Things to do After University

If you were to ask me “When you’re 40, what do you want to be doing and where?” I would have probably not have specifically said “I’d like to be living in Europe somewhere, writing books, teaching at a university, and drinking my weight in cinnamon-flavored liqueurs.” But it would be something along those lines.

I am very happy with my position in life. I have a wonderful job teaching at a university, I have great intelligent and interesting friends, and I have a variety of hobbies and pastimes. I have a side hustle that’s becoming more of a paid job.

But I did not get here by “traditional means.” I didn’t fly through college, get into an MA program, and dive directly into the profession of my choice. I had some idea of what I wanted to do, but I wasn’t sure exactly what hat was, so I spent years behind bars, working in bookshops, farms, and freelancing articles about mudflap production and well depth. I taught at a language school, spent years as the bottom totem, and learned the field. And I wouldn’t trade it for anything.

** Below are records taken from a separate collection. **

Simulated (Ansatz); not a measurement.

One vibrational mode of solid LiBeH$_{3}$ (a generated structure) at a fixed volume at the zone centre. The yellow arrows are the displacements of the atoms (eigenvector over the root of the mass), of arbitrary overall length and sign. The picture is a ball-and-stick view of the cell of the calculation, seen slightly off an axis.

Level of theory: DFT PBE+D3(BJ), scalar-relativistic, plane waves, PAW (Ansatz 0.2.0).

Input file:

I think about these things when students ask me for advice on what to do next. They’re 22ish, and about to graduate university. And they want to know, what now? While I won’t dissuade anyone from doing what they want, I make a few suggestions below of what to do in the two years after you graduate.

Before you say that these are unreasonable, let me just say – no, they’re not. These years are the freest you will probably ever be again. Therefore I suggest that you take these two years to be less pragmatic than might seem reasonable. The suggestions I make could help you become more interesting, explore your interests, learn about yourself and the world. Also, you never know what path it will send you down in life. Plus, a forty hour a week job or grad school will always be there waiting for you when you come back. So don’t be in such an almighty rush to get there.

Work in a Service Industry  

For some years in my mid-twenties I worked in a bookstore and as a waiter and bartender. In the first place, a service industry or retail job involves very few out of work concerns. You go to work, you do the work, you leave work. Additionally, you will probably meet a lot of likeminded people in these jobs. These are young people who are just starting off, so it’s a wonderful place to make more friends and expand your horizons.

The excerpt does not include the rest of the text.